I have to comment on this. I hear it all the time, and I believe it is a bit overblown.

In the 19th Century it was well known that most single action revolvers such as the Colt Single Action Army were not safe to carry fully loaded with a live round under the hammer. This is because the so called 'safety cock' notch on the hammer was narrow, but more importantly, the sear, or tip of the trigger that engaged the 'safety cock' notch was very thin and fragile. It did not take much of a blow to the hammer spur to shear off the sear. This meant that a Colt dropped on its hammer was very likely to discharge. This was well known by shooters familiar with the SAA and other single action revolvers, so it was common practice to only 'load five beans in the cylinder' and leave the hammer down on an empty chamber. If one knew one was going to be imminently engaged in a gun fight, one would load all six, otherwise it was common to carry these revolvers with the hammer down on an empty chamber.

In this photo of the lockparts of a SAA, the lower arrow is pointing to the sear, the upper arrow is pointing to the 'safety cock' notch, with its overhanging lip. It did not take much of a blow to shear either one.





Because the weaknesses of 'safety cock' notch on the hammers of most single action revolvers was well known, double action revolver manufacturers went to considerable trouble to make the designs safer.

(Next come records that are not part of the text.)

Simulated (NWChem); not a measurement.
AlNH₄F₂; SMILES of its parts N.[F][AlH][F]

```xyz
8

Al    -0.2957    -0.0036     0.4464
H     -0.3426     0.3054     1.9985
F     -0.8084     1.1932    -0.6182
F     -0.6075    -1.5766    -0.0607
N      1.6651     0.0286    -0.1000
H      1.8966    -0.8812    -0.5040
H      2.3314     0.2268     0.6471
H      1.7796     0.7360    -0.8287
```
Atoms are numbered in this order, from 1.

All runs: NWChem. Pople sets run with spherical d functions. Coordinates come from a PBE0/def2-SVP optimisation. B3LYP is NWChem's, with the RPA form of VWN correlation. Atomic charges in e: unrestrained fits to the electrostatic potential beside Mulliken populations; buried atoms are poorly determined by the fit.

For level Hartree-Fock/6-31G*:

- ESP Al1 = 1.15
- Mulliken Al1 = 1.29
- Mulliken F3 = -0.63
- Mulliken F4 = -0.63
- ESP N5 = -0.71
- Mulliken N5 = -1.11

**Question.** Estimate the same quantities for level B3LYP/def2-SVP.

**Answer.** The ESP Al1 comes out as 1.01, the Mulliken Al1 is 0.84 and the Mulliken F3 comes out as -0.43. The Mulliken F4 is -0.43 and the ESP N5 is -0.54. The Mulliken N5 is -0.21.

This is a photo of a pre-hammer block S&W 38. The part directly under the hammer is called the rebound slide, and it has been part of S&W designs for well over 100 years. When the rebound slide is all the way forward, the hump on the top wedges the hammer back, pulling the firing pin back away from a round under the hammer. Yes, it is true that accidents did happen with this design, including the well documented ship board accident in 1944 when S&W designed the current style of hammer block, the third such design. But just look at the cross sections of the parts and compare them to the Colt parts. There are three ways this design could fail and the gun could discharge if the hammer received a stout blow.

1. The lower part of the hammer could shear off, where I drew the red line.
2. The rebound slide could be crushed, shoving the hump down into the hollow rebound slide.
3. The stud the hammer rotates on could shear.





I submit these old Smiths without hammer blocks are not as unsafe as many modern shooters imply. Just look at the cross section of the parts involved. They are much more robust than the single action parts. Yes, caution should always be used with loaded firearms, but I have never heard of policeman only carrying five rounds in these old revolvers for fear of a discharge if the gun landed on its hammer.

Just my humble opinion that they are not quite as unsafe as is often implied.